The warning, published in the Moscow newspaper “Trud, ” sharply attacked three aged Jews charging them with allegedly dealing with the Israeli Embassy and other foreigners and with speculating in religious articles. Prayer books, prayer shawls and other religious articles are in short supply in the Soviet Union because of government bans on their imports or manufacture.

Singled out in the newspaper attack were Moise Chernukhin, 56; Zinovy Roginski, 66; and Shimon Sheiffer, 80. The attack closely paralleled a similar newspaper harangue against alleged Jewish relations with Israelis which preceded the closing of the Lvov synagogue last year.

Charging that Chernukhin had provided foreigners since 1939 with false reports about conditions in the Soviet Union, Trud asserted that he sold at speculative prices religious articles he obtained from tourists. The paper said he collected goods for speculation at the synagogue and had taken “books of dubious content” from the Israel Embassy.

Trud said Chernukhin’s behavior was so disgraceful that he was ousted from membership in the Moscow Synagogue Council of 20, a group that guides the synagogue’s affairs. Charging that he could neither read nor write, the Moscow paper said Chernukhin was invited last year to the Israel Embassy for a party honoring the Israel delegation to the world Congress for Peace and Disarmament.

(An Israeli embassy spokes man in Moscow noted that, as an official of the synagogue, Chernukhin was invited to embassy functions and that the invitation always went through the Chief Rabbi in Moscow as a matter of protocol.)

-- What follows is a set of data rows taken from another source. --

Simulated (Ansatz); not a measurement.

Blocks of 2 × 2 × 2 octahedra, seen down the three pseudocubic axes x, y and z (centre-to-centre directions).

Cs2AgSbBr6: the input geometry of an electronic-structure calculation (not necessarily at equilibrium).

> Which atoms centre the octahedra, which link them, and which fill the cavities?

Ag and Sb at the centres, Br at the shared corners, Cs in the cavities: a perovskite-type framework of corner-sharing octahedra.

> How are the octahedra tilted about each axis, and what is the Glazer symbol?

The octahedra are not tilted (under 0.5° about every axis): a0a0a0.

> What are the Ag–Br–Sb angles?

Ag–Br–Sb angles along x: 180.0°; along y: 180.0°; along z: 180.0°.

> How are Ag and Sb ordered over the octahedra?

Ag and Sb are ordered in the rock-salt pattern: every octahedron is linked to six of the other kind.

Trud said that Roginsky, at a reception at the Israel Embassy last year in celebration of the Jewish New Year, allegedly had for speculative purposes picked up prayer shawls, prayer books and other literature made available on tables in the room. Sheiffer was criticized for having allegedly entered the special enclosure reserved for foreigners at the synagogue where he was said to have begged for prayer shawls, literature and “souvenirs. ” Israeli diplomats are obliged to sit at a special reserved section in the Moscow synagogue to prevent Russian Jews from coming in contact with them.